Peter Carey's novel Oscar and Lucinda is most fundamentally about belief systems — belief in love,Christianity, the dream of liberating one's gender from the bonds of industrialism, dreams of Empire and progress. Glass, crystal and luminous objects form a significant chain of images that run like filaments through these belief systems. How might the description of the Prince Rupert Drop — cited below — be an important corollary to the functioning of belief systems in the novel?

How might such totalizing structures as the Prince Rupert Drop — solid in its totality, but vulnerable once even ever so slightly deconstructed — serve, for us, as modern readers, as a model for Post-colonial critiques of the discourse of empire, civilization and progress?

From Oscar and Lucinda:

You need not ask me who is Prince Rupert or what is a batavique because I do not know. I have, though, right here beside me as I write...a Prince Rupert Drop — a solid teardrop of glass no more than two inches from head to tail. And do not worry that this oddity, this rarity, was the basis for de las Basties' technique for toughening glass, or that it led to the invention of safety glass — these are practical matters and shed no light on the incredible attractiveness of the frop itself which you will understand faster if you take a fourteen-pound sledgehammer and try to smash it on a forge. You cannot.....

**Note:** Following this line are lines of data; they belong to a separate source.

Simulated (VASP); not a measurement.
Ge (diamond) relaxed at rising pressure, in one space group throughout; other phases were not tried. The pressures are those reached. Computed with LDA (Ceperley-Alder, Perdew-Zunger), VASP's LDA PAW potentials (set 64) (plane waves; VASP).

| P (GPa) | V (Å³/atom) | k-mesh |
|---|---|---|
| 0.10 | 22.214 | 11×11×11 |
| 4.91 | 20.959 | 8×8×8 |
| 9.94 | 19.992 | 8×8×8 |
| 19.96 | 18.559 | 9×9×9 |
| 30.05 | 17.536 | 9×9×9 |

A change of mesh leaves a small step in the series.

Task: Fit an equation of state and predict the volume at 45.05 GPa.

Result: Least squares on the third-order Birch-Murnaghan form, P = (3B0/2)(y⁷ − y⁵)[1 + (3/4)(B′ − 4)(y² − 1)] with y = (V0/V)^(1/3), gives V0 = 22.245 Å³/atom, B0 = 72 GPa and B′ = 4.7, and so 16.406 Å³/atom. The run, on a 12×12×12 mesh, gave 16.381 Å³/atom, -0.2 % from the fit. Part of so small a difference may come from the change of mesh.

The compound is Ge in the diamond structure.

For although it is strong enough to withstand the sledgehammer, the tail can be nipped with a pair of blunt-nosed pliers. It takes a little effort. And once it is done it is as if you have taken out the keystone, removed the linchpin, kicked out the foundations. The whole thing explodes. And where, a moment before, you had unbreakable glass, now you have grains of glass in every corner of the workshop — in you eyes if you are not careful — and what is left in your hand you can crumble — it feels like sugar — without danger (108).

In addition to the questions above, you might also think about how the description of the Drop functions in Carey's narrative itself. That is, how does the description of the Drop's destruction foreshadow events in the later sections of the novel?